The relationship comes first. The ability to give and receive upward feedback is dependent on the relationship and level of trust between you and your boss. Before giving feedback, you need to gauge whether your boss will be open to what you have to say. If you know that your boss is unreceptive to feedback, is likely to react negatively, or if you have a rocky relationship, it’s better not to say anything. However, if your boss is open-minded and you have a good relationship, you owe them the straight talk. As with any feedback, your intentions must be good and your desire to help your boss is paramount.

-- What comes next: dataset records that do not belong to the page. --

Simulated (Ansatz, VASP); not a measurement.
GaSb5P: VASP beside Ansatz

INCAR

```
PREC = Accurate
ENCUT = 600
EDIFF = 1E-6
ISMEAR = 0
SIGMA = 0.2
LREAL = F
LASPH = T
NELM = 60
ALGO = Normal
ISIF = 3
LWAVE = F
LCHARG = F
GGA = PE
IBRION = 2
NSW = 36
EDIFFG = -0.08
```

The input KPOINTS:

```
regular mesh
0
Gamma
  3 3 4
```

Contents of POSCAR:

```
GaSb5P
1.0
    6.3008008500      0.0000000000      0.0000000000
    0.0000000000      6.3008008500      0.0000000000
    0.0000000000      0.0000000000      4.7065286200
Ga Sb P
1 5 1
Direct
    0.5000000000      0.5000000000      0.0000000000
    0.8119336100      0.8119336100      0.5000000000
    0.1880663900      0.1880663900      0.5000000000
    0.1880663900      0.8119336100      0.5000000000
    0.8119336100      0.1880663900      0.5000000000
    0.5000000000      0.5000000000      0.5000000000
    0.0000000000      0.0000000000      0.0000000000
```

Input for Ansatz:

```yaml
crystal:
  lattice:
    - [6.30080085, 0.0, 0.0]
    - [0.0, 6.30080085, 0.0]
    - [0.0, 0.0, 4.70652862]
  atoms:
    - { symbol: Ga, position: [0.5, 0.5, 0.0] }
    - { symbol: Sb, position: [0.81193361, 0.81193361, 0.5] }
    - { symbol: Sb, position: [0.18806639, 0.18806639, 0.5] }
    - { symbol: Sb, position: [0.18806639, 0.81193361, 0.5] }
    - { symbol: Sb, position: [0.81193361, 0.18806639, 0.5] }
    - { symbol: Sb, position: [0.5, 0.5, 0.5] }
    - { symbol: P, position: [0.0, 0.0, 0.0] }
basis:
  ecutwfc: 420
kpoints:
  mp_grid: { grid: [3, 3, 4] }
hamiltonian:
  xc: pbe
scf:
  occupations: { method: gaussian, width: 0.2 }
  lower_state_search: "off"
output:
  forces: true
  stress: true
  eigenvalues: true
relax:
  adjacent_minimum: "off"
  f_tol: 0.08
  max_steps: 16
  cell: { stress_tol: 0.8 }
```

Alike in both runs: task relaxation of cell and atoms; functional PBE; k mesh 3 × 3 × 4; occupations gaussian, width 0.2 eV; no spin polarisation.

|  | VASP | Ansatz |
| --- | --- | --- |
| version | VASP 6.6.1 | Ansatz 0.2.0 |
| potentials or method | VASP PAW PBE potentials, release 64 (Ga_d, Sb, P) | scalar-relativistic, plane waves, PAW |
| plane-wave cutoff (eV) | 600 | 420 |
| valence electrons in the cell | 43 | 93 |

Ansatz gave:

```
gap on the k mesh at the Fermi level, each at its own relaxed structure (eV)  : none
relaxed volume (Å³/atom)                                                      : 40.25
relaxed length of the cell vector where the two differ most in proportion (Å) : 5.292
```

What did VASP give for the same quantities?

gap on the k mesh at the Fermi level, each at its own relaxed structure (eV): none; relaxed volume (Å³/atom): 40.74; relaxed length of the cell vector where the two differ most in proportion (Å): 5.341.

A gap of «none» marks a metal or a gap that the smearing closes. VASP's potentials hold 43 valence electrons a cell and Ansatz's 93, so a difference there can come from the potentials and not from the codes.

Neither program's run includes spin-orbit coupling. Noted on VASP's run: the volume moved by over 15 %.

Ask first. If you’re unsure if your boss is open to candid feedback, ask them. Feedback can result in learning, and everyone should be open to learning, no matter his or her position. Hopefully your boss will say yes, and that will make giving the feedback a little easier. If you get the feeling your manager isn’t wild about receiving upward feedback, look for anonymous ways to share your thoughts, such as a 360-feedback process.
Make your feedback timely. Ideally, you want to give feedback as soon as you can and in an appropriate setting after something has happened. After that, details can get fuzzy. If you can’t get together to talk soon after the situation, write down what happened - in detail - so that when you are able to meet, you can quickly recall events accurately.
Be specific. For feedback to be effective and have an impact, make sure it’s specific. For example, “When you brief me on a project, it would be more helpful to give me the goals and desired outcomes instead of a list of tasks you want me to complete. I can figure those things out on my own,” is better than saying, “I don’t like how you give project briefs.” The second isn’t actionable and doesn’t give your manager insight on how to change or improve.
Choose your delivery method carefully. Although email or instant messenger is tempting, it’s best to talk face to face when giving feedback. It might be awkward and more difficult than just typing up your suggestions and hitting send, but having a real conversation will ensure the message you want to deliver is the one received. Body language often says more than spoken words; if you go into the meeting with a smile and relaxed manner, you can start things off with the right tone. And if you see your manager getting tense, you can adjust your tone and clarify your words so that the conversation stays meaningful.
When your boss bites back. No matter how thoughtfully you’ve prepared and delivered your feedback, your boss may get upset or be defensive about the feedback you’ve given. If you were asked for the feedback, you should hold your ground and explain that you were doing what was asked of you. Sometimes reframing the feedback can help. Often feedback is more easily received if you frame it in terms of what your boss cares about.
When in doubt, hold your tongue. If you’re not sure if your boss wants to hear feedback or if the subject of the feedback is a sensitive one, it’s almost always better to not speak up. There is no reason to risk your working relationship or your job, unless you feel your boss’s behaviour is putting the organisation or your unit in jeopardy. Instead, look for opportunities to give anonymous feedback, such as a 360-degree feedback process.